- Textures are taking 90 seconds [ Total 900 textures with total size 1056 MB]
- 820 MB [509 files] of the above textures are in DDS format , texture size is power of 2, and is DXT5
- 242 MB [392 files] of the above textures are in PNG format , where texture size is not power of 2 and is random
It would be better to not have a monolithic load for these, if you can design it to load them asynchronously at a less critical stage, the better for your game.
That said, let's check some things:
Are you loading the DDS images directly into a single location in memory using the fastest operations and a single call? That is, if you are reading and parsing the DDS images as you go along that is the wrong approach. As it is Windows, that means using asynchronous IO and callbacks. Open the files with CreateFile using the FILE_FLAG_OVERLAPPED and FILE_FLAG_SEQUENTIAL_SCAN flags, and use ReadFile to read the entire file into a single buffer at a time. Send all 509 file requests to the OS at once and it will intelligently take steps to minimize disk seeks, and pick up pieces of other files as the heads move across the platter. They'll each report back when the individual files are done.
If you do that, loading the 820 MB of textures should approach whatever the ideal transfer speed is from your disk. For a spindle drive that may be anywhere from 15 to 40 seconds. If instead your machine has a quality modern SSD, the time could be about three seconds.
For your 400 PNG files, the most direct answer is "Don't Do That!" DDS can be used directly from disk but PNG files need to be decoded, meaning you need time and space to process each one. Transform them as a build step if at all possible so you avoid the enormous runtime hit.
The exact decompress time will depends on the details of the image and the library.

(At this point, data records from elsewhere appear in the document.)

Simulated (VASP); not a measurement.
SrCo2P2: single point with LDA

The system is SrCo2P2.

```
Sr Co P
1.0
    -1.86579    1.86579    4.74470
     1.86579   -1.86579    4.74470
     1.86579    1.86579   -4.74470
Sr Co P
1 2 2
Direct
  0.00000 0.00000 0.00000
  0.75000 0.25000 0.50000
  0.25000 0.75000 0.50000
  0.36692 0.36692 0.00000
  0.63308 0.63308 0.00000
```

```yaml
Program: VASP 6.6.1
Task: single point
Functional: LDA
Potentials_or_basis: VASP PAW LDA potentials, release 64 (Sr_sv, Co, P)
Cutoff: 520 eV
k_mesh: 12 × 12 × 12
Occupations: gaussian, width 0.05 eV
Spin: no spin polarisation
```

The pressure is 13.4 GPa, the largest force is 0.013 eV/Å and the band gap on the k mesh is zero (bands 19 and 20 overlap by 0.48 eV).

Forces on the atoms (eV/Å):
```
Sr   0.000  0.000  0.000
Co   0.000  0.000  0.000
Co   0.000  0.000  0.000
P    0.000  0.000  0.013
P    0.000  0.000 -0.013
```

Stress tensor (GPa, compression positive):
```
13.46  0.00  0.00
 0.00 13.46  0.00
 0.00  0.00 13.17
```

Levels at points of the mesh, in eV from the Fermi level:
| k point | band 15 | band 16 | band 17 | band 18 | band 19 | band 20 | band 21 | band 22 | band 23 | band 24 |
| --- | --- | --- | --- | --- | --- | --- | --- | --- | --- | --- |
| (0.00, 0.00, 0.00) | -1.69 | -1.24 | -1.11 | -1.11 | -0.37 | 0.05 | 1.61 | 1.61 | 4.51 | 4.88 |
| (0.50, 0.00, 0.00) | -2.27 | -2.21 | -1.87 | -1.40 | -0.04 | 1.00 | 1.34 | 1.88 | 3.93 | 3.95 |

If for some reason you absolutely must have PNG files rather than DDS files, parallelism is your friend. Make sure every processor is working. Depending on the libraries you are using that likely means multiple image decoders per virtual processor. (For strictly processor-bound tasks it is often best to have a 1:1 ratio, but that probably isn't what is taking place.) It will depend internally on how they are doing the work. If internally they are doing slow operations like blocking file reads and blocking memory tasks, you might consider going 2x, 3x, 4x or more per processor since they'll be spending so much time in those other non-compute operations.
If at all possible, use DDS files loaded directly into memory and not parsed.